Too big record size
-
Hi,
When indexing website content via CLI command “wp algolia reindex –all”, I am getting the following error on number of records.
Record at the position 144 objectID=133092-0 is too big size=11814/10000 bytes. Please have a look at https://www.algolia.com/doc/guides/sending-and-managing-data/prepare-your-data/in-depth/index-and-records-size-and-usage-limitations/#record-size-limits
Does the plugin provide a way to split post content into multiple records?

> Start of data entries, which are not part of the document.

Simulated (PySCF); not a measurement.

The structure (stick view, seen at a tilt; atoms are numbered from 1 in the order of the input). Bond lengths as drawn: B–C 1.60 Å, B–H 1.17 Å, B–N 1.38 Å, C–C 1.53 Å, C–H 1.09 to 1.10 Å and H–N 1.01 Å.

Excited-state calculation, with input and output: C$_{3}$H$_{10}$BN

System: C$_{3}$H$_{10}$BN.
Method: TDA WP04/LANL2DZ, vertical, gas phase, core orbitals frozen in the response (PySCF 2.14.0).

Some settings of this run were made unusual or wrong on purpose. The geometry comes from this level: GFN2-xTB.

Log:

BTW. Is there a public plugin roadmap where we can learn about new developments and upcoming features?
-
The plugin is already splitting post content into multiple records for you, to be fair. https://github.com/WebDevStudios/wp-search-with-algolia/blob/main/includes/indices/class-algolia-searchable-posts-index.php#L140-L172
For example,
133092-0
,133092-1
,133092-2
would be 3 records for the post with ID133092
Why the size isn’t getting calculated correctly for post
133092
isn’t something I can necessarily answer on my own, though I’m curious what content may be in it.Regarding any type of public roadmap for things, the GitHub repo page would be best https://github.com/WebDevStudios/wp-search-with-algolia
For example, here’s what we presently have slated for 2.9.0 https://github.com/WebDevStudios/wp-search-with-algolia/milestone/20
Thank you for your detailed answer.
While I see in Algolia records with ID ending -1 or -2, I don’t see other parts of these records, meaning -0, -1, -2. I only see one of the parts. Do you know how to see all parts of split record to check what the date in them look like?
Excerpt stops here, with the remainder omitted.